Reading data from a file that contains text and binary data on each line?

John_Fatte · December 11, 2023, 6:58pm

I need to read some data from a file that contains mostly string data on each line, but each line includes a social security number which is encrypted into binary data. The problem is, I need to read the data after the encryption and the encrypted data (SSN) takes up a different length for each line of data in the file, so I can’t rely on the data after the SSN being in the same location for each employee.

I have the file layout and all the data before the social security number is in the same location, but after the social security number, the location of the data varies.

Any suggestions on how to approach this issue?

Gilles_Plante · December 11, 2023, 7:25pm

My guess is that there is a way to determine where the encoded SSN ends on the line from the data on the line. If not, no one will be able to read and decrypt the SSN.

For sure you need to read each line as binary data. Do you know where the SSN starts and the encryption used ?

Kem_Tekinay · December 11, 2023, 7:39pm

You’re in for a world of hurt. Any way to change the file format so the encrypted data is encoded either as hex or base 64?

John_Fatte · December 11, 2023, 8:04pm

Kem, you are correct. I am hurting with this one because everything I’ve tried has failed to work. Oddly, I’m converting this from a Visual Foxpro application that DID work.

Jeff_Tullin · December 11, 2023, 8:05pm

Sample of the file?
Do you have the code of the Foxpro app?

John_Fatte · December 11, 2023, 8:06pm

I know where the binary data starts, that’s a constant. But the only way I know to get past the binary data is to read each successive character until I get back to an ASCII character, then continue reading from there.

Rick_Araujo · December 11, 2023, 8:08pm

Are you dealing with fixed size records? Can you share some sample? You can use some hex/binary editor to cut a sample with few records and even change some confidential contents before sharing. Like “Mary Jane” → “Mary XXXX”

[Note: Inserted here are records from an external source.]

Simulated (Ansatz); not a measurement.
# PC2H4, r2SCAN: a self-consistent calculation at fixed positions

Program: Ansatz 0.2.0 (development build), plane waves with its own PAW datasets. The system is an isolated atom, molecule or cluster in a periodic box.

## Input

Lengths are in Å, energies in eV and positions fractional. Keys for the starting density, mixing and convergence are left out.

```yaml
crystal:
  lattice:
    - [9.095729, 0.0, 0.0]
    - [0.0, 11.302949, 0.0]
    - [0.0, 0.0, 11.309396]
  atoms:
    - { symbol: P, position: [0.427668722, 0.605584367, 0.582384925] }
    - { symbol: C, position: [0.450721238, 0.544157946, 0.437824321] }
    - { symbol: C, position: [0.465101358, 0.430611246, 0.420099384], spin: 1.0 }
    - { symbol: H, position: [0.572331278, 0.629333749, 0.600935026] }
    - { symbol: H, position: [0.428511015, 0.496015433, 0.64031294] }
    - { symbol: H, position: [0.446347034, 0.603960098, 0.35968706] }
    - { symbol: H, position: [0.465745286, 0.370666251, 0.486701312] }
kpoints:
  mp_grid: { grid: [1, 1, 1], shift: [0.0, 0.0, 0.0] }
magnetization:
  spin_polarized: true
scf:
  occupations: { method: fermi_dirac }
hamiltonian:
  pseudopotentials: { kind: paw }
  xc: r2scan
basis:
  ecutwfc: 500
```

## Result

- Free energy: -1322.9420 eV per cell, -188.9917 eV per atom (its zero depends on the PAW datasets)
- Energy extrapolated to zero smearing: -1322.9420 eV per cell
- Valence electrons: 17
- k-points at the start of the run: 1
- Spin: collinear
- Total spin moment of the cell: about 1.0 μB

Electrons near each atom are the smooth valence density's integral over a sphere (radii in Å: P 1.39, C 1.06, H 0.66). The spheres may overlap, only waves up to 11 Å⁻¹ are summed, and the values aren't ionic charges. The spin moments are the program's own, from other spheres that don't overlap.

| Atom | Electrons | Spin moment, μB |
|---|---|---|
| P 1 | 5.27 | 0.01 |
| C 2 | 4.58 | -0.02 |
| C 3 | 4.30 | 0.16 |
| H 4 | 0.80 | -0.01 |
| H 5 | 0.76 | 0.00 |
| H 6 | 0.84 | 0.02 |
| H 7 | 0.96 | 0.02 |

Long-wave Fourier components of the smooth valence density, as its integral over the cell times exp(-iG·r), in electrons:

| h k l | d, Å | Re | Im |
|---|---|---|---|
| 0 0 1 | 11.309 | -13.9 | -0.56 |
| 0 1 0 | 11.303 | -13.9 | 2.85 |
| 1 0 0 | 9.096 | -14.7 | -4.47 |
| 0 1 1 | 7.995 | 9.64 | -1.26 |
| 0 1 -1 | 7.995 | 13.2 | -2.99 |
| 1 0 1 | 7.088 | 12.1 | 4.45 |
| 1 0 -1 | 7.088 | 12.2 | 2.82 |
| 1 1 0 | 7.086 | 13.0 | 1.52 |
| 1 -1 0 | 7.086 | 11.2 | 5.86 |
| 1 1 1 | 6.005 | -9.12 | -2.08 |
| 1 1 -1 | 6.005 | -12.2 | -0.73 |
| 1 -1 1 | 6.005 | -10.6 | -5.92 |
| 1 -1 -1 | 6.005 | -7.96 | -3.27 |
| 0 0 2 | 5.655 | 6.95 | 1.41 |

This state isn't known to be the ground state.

Christian_Wheel · December 11, 2023, 8:49pm

Having had to reverse-engineer a few binary formats for use in Xojo just in the last few months, I can confirm you are in for a world of hurt. A hex editor will be your best friend, and I found the Chilkat BinData and FileAccess plugins to offer a few beneficial shortcuts over using Xojo MemoryBlocks (which are still necessary in some cases).

But the only way I know to get past the binary data is to read each successive character until I get back to an ASCII character, then continue reading from there.

The catch with this approach is there’s no way to tell if the ASCII character is part of the binary data or not. The program that wrote these files must have some way of determining the binary length.

Often times the binary data has a 2 or 4 byte header containing the length of the record. Pull that apart in a hex editor and see if you can find any binary numeric data, checking both big and little endians for values that correspond with the length of the binary data as you can see it.

John_Fatte · December 11, 2023, 8:56pm

Data sample:

00014420141108000100000000000000000013000000000000000144201411140001346484PNEM 000096188+000068120+000068120+¬ƒ—’≈”‘””ƒƒƒ∞∞∞∞∞∞∞∞∞K1 00004809+000086079+00000000005635+

Christian_Wheel · December 12, 2023, 1:36am

To be honest, seeing the data in this form is not really helpful, as the forum software changes the formatting.

Can you upload a binary file containing a record or two with the surrounding data? You might need to use a hex editor to change the ascii data and protect the privacy of the individuals involved.

Rick_Araujo · December 12, 2023, 1:58am

like 3 records, 1 record is useless to analyze structure consistency.

Tim_Hare · December 12, 2023, 2:24am

Reverse engineering a data structure is so much fun!

An aside: make sure you’re working with the B versions of the string functions, so you’re dealing with bytes and not characters.

Rick_Araujo · December 12, 2023, 2:59am

No guaranties. But some are really simple, as fixed size records in one file and indexes in other file. If it is variant, it must have control fields, and you guys may suffer to find how to read the records correctly ( I won’t have time for that). Some could have separators, control chars, but having a binary field in the middle of the record would be weird, because coincidences could occur and data bytes could be confused with control chars. That’s why I’m curious about those unusual records said made of “lines”.

Andrew_Lambert · December 12, 2023, 3:10am

Are you sure about that? Length in characters is not the same as size in bytes; it’s not something you can see in a text editor.

The size wouldn’t need to be given if it’s always going to be the same, and SSNs are always the same size. So, unless the encryption is randomly adding padding I see no reason why it should be variable-length.